(1950- ) was born in Melbourne and studied English at La Trobe University without taking a degree. Best known as a playwright, he has published
Albert Names Edward in
Five Plays for Radio (1975), ed. Alrene Sykes,
Inner Voices (1977),
Visions (1979), two plays published together,
Inside the Island and
The Precious Woman (1981),
Sunrise (1983),
The Song Room in Seven One-Act Plays (1983) ed. Rodney Fisher,
The Golden Age (1985)
Capricornia (1988), from the novel by Xavier Herbert,
Così (1992) and
The Temple (1993). His other plays include 'Kiss the One-Eyed Priest' (1973), 'Sleezee' (1977), 'The Death of Joe Orton' (1980), 'Spellbound' (1982), 'Prince of Homburg' (1982), 'Royal Show' (1982), 'Byzantine Flowers' (1990), 'Summer of the Aliens', and 'Radiance'. He has also translated and adapted European plays, such as
La Dame aux Camellias and
Cyrano de Bergerac, and written operas, film scripts, and plays for radio and television. His television play 'Displaced Persons' (1985) had a wide impact and was followed by 'Hunger' (1986) and 'The Lizard King' (1987). Nowra is also attracted by fiction and has published two novels,
The Misery of Beauty (1976), which won the fourth Angus & Robertson fellowship, and
Palu (1987).
The Cheated (1979), a collection of newspaper reports of personal catastrophes or tragedies, reflects his interest in extreme situations.

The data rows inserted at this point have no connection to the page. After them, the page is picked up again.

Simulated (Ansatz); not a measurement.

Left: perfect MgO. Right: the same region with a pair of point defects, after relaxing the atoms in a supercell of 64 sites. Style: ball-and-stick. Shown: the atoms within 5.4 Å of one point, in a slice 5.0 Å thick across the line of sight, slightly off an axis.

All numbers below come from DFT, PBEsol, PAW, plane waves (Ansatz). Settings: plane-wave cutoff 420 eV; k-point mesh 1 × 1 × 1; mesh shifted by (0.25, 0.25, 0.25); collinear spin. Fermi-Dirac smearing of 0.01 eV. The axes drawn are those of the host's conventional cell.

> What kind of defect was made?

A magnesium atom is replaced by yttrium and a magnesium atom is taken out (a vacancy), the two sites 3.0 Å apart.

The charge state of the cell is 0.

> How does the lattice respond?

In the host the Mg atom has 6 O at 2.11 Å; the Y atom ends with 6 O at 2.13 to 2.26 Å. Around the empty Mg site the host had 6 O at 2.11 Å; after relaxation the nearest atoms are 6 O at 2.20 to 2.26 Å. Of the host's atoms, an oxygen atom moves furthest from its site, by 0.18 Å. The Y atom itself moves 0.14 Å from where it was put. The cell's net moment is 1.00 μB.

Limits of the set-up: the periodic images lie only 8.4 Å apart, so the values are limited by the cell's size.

Louis Nowra, ed. Veronica Kelly (1987) includes interviews with Nowra and critical articles on his work. Nowra won the Canada/Australia Literary Award in 1994.
Sometimes classed with Stephen Sewell as representing a second wave of Australian drama, Nowra is like Sewell in his interest in black comedy, gothic passions and an epic style of theatre which studies individuals in broad historical and political contexts. Nowra is concerned more with exploring timeless questions about human motivation, aspirations and interdependence than with re-creating a specific Australian environment, although most of his dramatic situations are analogical reflections of Australia history. Fascinated by post-colonial contexts in particular and their resonances for Australia, he frequently implies the repressed presence of the Aboriginal experience within the Australian cultural consciousness.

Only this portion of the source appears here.